'There won't be any passport controls at Border' - Taoiseach
Taoiseach Leo Varadkar has said he remains "very confident" there will be no need for passport controls on the Border after Brexit.
Mr Varadkar was responding to concerns raised by former president Mary McAleese, who questioned how the EU and UK could differentiate between Irish citizens, who are set to be allowed to travel freely across the Border, and other European nationals.
Mrs McAleese said she did not know how some form of ID checking could be avoided.
If the Common Travel Area (CTA) agreement remains in place after Brexit, UK and Irish citizens will continue to be able to work and travel across the two jurisdictions.
Mrs McAleese queried how the UK authorities would be able to establish whether a person crossing the Border was a beneficiary of the CTA or not.
"My view is that sooner or later pressure will come on to make it an ID card phenomenon," she said.
The Taoiseach, who like Mrs McAleese was interviewed on the Border issue by RTE, said he was sure passport controls would not be needed.
He highlighted that the British government would seek to control immigration not by physical checks on borders but by imposing limits on rights to work and claim benefits.
"In life and politics nothing is 100pc certain, but I am very confident that there won't be passport controls between Northern Ireland and Ireland," said Mr Varadkar.
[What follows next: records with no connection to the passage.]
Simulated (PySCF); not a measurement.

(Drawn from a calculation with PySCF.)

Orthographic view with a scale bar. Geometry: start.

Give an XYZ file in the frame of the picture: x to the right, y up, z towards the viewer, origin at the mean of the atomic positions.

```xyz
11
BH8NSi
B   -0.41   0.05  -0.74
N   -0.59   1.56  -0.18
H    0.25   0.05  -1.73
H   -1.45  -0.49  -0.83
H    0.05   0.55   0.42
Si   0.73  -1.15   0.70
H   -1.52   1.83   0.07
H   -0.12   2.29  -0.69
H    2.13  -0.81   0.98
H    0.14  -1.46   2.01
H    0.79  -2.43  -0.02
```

"We want to stay in the Common Travel Area, which allows people to travel freely between north and south and Britain and Ireland.
"The British government wants that too and so do our European partners.
"So while there will be a big debate and difficult negotiations around issues such as trade, around issues such as the financial settlement, the fact that Dublin, Belfast, London and Brussels want to continue passport-free travel between Northern Ireland and Ireland gives me absolute assurance.
"I understand former president McAleese's concerns, but it is one area that I am very sure about, and that's that there won't be a requirement to produce a passport to travel to Northern Ireland.
"The reason why I can be confident that there won't be passport controls between Northern Ireland and Ireland is the fact that nobody is looking for them."
Mr Varadkar swapped his usual suit and tie for a pair of runners and shorts yesterday when he took part in a gruelling test of his stamina.
The fitness fanatic put his best foot forward as he completed the Dublin City Triathlon in the Phoenix Park in one hour, 39 minutes and 36 seconds.
Mr Varadkar posed on the finishing line alongside Housing Minister Eoghan Murphy, who also completed the gruelling challenge.